Chapter 2. Installing and Running Drill

Drill is a layered Java application. At the core is a set of Java JAR files that you can include in another Java application. Drill calls this the embedded mode. The sqlline tool we’ll discuss is one example; the JDBC driver is another. The embedded mode is handy for learning Drill or to work with datasets stored on your local machine.

More typically, however, you run Drill as a server. Drill calls this the server mode. The Drill server, called a Drillbit, is just a wrapper around the core Drill library, so you get much of the same functionality either way. You can run a single Drillbit, or you can run multiple Drillbits on a cluster. Drill calls this distributed mode. The key advantage is that distributed mode provides much easier access to distributed filesystems, such as HDFS or S3.

You can run a single Drillbit on your laptop, which lets you try out the server features that you’ll use in production, including working with distributed filesystems. It is important to note that you can do a lot with Drill without requiring a Hadoop cluster at your disposal. When it’s installed on a cluster you work with Drill in exactly the same way as on your laptop, but now Drill will distribute its load across multiple machines. When you run Drill as a server, you will also need ZooKeeper running.

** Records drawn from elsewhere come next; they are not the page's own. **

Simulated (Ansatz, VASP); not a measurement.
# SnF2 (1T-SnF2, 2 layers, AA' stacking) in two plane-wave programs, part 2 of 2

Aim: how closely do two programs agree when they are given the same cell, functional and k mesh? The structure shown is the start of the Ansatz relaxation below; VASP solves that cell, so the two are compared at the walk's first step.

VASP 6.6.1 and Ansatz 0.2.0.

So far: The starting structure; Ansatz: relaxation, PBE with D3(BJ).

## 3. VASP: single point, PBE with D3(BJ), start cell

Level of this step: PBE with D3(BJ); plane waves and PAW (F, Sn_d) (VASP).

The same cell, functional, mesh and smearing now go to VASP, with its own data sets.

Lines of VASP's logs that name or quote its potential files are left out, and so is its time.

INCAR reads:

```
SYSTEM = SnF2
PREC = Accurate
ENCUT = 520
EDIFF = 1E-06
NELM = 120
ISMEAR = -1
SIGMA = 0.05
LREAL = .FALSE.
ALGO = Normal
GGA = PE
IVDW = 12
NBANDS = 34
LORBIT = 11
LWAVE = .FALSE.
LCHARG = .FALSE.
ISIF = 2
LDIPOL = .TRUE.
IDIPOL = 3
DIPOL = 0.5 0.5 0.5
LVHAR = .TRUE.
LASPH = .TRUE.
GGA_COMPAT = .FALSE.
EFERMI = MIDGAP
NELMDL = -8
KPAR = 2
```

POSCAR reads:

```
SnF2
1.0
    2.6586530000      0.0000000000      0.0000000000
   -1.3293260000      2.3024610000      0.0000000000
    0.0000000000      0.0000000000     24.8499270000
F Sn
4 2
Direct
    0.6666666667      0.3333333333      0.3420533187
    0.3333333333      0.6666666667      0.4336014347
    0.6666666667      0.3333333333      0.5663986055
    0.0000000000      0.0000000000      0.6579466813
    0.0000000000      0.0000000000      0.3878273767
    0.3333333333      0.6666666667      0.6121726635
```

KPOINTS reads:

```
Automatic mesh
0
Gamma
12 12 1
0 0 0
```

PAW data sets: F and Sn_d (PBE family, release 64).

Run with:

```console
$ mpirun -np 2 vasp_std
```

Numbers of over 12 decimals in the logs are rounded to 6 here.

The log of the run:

This chapter explains how to install Drill on your laptop, run it in both embedded and server modes, and configure your system to work with Drill. Chapter 9 explains how to run a distributed set of Drillbits on a production cluster.

After you install Drill, there are several ways of interacting with it. In addition to the command-line interface, you can interact with Drill via most BI tools through Drill’s ODBC/JDBC interface. Drill also comes with a web interface, which we cover in Chapter 4.

If you just want to experiment with Drill, it is available preinstalled in a few publicly available virtual machines such as the Griffon Distribution for Data Science,1 the MapR Sandbox, and others.

If you are interested in trying out Drill, it is sufficient to install Drill on your laptop and run it in embedded mode.

Preparing Your Machine for Drill

Before you install Drill on any machine, you need to have the Oracle Java SE Development Kit 8 (JDK 8) installed, which is available from Oracle’s website.

If you already have the JDK installed, you can verify the version as shown here:

$ java -version
java version "1.8.0_65" 
Java(TM) SE Runtime Environment (build 1.8.0_65-b17) 
Java HotSpot(TM) 64-Bit Server VM (build 25.65-b01, mixed mode) 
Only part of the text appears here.